No. of Recommendations: 9
From Barron's (sorry, no link)
'It is VW's valuation that deserves a closer look. Even with Friday's gains, VW shares are trading for about 3.7 times estimated 2023 earnings. VW shares are actually cheaper than that: In one way, they are practically free.
VW owns roughly 75% of Porsche AG (P911.Germany), the maker of the Porsche sports car. That stake is worth $83 billion, while VW's entire market capitalization is about $80 billion.
Excluding Porsche earnings, VW generated about $16 billion in operating profit last year. That's more than the $14.5 billion operating profit General Motors (GM) earned in 2022, and GM has a market cap of about $56 billion.'
Any comments?
No. of Recommendations: 2
Any comments?
Yes.
With the intention to diversify from holding Berkshire only, last Oct I bought Lufthansa. Three months and +60% later I swapped it against VW (US stock symbol: VOW) --- too soon as Lufthansa continued to rise faster than VW. Nevertheless I think longer term VW will be the better investment.
- With Revenue of around $280M
- Growth and Op.Margin conservatively estimated at 6% and 8% respectively
- and current Market Cap $80B***
the multiple of it's earnings in 5 years you pay now is as extremely low as it is for Meta or Carmax (around 4x) --- with some differences though:
- VW's growth/margin history is far less constant, making 5 year predictions more of a bet (but even with radically lowered growth/margin estimates IV5 is still low)
- It traditionally pays a high dividend, currently 4%.

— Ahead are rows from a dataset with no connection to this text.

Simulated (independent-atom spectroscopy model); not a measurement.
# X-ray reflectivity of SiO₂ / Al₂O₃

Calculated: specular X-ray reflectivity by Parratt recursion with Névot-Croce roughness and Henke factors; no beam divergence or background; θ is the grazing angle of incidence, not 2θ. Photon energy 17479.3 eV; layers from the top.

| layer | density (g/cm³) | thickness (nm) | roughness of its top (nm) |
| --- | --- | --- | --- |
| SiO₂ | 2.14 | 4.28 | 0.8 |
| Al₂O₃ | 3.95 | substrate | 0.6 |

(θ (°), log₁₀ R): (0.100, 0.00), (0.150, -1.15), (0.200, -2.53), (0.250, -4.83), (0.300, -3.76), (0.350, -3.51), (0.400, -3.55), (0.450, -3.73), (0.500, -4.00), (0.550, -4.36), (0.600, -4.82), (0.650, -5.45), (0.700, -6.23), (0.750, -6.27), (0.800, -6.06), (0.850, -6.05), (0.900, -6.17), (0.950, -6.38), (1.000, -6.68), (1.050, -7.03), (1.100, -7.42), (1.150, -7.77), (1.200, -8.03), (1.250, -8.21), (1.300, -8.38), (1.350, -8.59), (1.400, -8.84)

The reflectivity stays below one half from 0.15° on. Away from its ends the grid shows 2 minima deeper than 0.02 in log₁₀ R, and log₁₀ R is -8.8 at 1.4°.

- The so-called "VW law" gives the state (to be exact: "Niedersachsen") a "Sperrminoritaet" = it can block important decisions --- which is if I remember correctly why Mungofitch on the old board expressed his unwillingness to ever invest in VW.
***I don't know where Barron's $90B you quote come from; maybe they mean Euro's?
No. of Recommendations: 1
Correction: It's not Barron's who confused USD and EUR, but me: EUR 83B respectively $90B.